Archive for the ‘Oracle’ tag
Forecasting Oracle Performance. By Craig Shallahamer, Apress 2007. Page count: about 250 pages. (Here’s a link to the publisher’s site). Short version: buy it and read it, but make sure you don’t rely on it alone; deepen your knowledge through other sources.
I bought and read this book because I’m interested in performance, performance forecasting, and capacity planning. I’m not interested in forecasting Oracle performance per se. However, I have noticed that there is a lot of good literature in the Oracle arena that can apply to other databases (*cough* MySQL), and even systems of any type. Oracle and its practitioners are at least a decade ahead of MySQL in terms of treating performance scientifically.

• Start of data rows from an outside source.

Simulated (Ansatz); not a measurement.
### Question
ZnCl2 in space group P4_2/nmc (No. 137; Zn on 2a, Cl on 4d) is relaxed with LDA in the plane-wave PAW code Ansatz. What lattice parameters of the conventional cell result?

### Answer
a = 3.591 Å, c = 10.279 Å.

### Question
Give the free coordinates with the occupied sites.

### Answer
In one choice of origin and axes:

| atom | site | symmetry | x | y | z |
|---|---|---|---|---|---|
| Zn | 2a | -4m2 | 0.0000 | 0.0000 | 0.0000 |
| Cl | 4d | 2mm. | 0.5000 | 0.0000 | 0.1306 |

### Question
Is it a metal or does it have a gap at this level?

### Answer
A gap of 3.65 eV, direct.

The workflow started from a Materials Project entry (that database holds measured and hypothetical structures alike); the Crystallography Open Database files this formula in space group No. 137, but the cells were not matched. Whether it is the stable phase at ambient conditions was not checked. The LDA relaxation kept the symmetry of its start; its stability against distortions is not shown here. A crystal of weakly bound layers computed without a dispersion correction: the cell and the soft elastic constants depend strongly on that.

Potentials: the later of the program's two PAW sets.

This book is a compendium of performance forecasting techniques. It begins with an introduction to performance forecasting with simple models, and gradually gets into the more advanced techniques such as queuing theory, which match the real world better. It ends with chapters on ratio modeling, linear regression modeling, and scalability.
The book is fairly straightforward and easy to read. Chapter summaries are well written, and the structure is clear and well thought through. It has frequent case studies to show the topics through examples. I appreciated this; I think it makes things pretty clear, although it is a bit wordy sometimes. Some of my colleagues did not like the case studies at all. There really are a lot of case studies, so maybe he just went too far for some people’s taste. Some of them seemed a bit magical, too: “given that the sky is blue and grass is green, then e-to-the-i-pi plus one equals zero, and we’ll see why that’s so later.”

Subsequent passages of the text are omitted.